Metadata-Version: 2.0
Name: empythy
Version: 0.9.1
Summary: An off-the-rack NLP sentiment classifier- upload your own corpus or use the pre-installed ones
Home-page: https://github.com/ClimbsRocks/EmpathyMachines
Author: Preston Parry
Author-email: ClimbsBytes@gmail.com
License: MIT
Keywords: machine learning,data science,NLP,natural language processing,sentiment,sentiment analysis,sentiment prediction,twitter corpus,twitter,tweets corpus,movie reviews corpus,NLTK,automated machine learning
Platform: UNKNOWN
Classifier: Development Status :: 3 - Alpha
Classifier: Intended Audience :: Developers
Classifier: Topic :: Scientific/Engineering :: Artificial Intelligence
Classifier: License :: OSI Approved :: MIT License
Classifier: Programming Language :: Python :: 2
Classifier: Programming Language :: Python :: 2.7
Requires-Dist: nltk
Requires-Dist: scikit-learn

# empathyMachines
> A standalone NLP sentiment classifier you can import as a module

## Purposes

1. Offer a batteries-included NLP classifier you can use either on it's own, or to make sentiment predictions as part of a broder NLP project (for example, when classifying customer messages, whether the customer is angry or not might help you determine if this is a compensation request, or a request to adjust their address.)
1. Have the entire sentiment prediction process scaffolded so you can feed in your own training corpus, and easily train an NLP sentiment classifier.

## How to use

1. `pip install empythy`
1. `from empythy import EmpathyMachines`
1. `nlp_classifier = EmpathyMachines()`
1. `nlp_classifier.train()`
1. `nlp_classifier.predict(text_string)`

### Corpora included

#### NLTK Movie Reviews
The classic sentiment corpus, 2000 movie reviews already gathered by NLTK.

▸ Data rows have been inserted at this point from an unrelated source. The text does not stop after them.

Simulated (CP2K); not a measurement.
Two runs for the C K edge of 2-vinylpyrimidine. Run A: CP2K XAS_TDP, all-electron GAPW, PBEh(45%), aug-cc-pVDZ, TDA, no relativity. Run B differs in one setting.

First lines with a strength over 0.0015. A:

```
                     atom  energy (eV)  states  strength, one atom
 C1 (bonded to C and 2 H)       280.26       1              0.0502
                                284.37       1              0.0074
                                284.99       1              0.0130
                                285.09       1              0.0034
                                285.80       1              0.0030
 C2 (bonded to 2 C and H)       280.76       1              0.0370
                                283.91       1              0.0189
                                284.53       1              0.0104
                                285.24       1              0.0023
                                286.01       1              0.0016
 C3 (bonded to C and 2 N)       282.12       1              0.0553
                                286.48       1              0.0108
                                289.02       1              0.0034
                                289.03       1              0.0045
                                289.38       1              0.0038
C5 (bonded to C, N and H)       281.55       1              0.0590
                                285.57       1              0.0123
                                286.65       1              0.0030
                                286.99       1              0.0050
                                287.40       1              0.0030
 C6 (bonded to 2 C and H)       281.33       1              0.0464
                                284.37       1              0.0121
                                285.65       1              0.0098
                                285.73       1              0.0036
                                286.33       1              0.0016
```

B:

#### Assembling a custom Twitter sentiment corpus
[CrowdFlower](http://www.crowdflower.com/data-for-everyone) hosts a number of Twitter corpora that have already been graded for sentiment by panels of humans.

I aggregated together 6 of their corpora into a single, aggregated and cleaned corpus, with consistent scoring labels across the entire corpus. The cleaned corpus contains over 45,000 documents, with positive, negative, and neutral sentiments.


### Train on your own corpus

Feel free to train a classifier on your own corpus!

Two ways to do this:
1. Read in a .csv file with header row containing "sentiment", "text", and optionally, "confidence"
    - Pass the name of the .csv file to train, like so:
    - `nlp_classifier.train(corpus='custom', corpus_path='path/to/custom/corpus.csv')`
1. Pass in an array of Python dictionaries, where each dictionary has attributes for "sentiment", "text", and optionally, "confidence"
    - `nlp_classifier.train(corpus='custom', corpus_array=my_array_of_texts)`
    - Two important parts to this, both `corpus='custom'`, and `corpus_array=my_variable_holding_the_documents`.

### Advanced Usage
1. `nlp_classifier.train(verbose=False)` to turn off print status statements while training.
1. `nlp_classifier.train(print_analytics_results=True)` to print out results of training the classifier.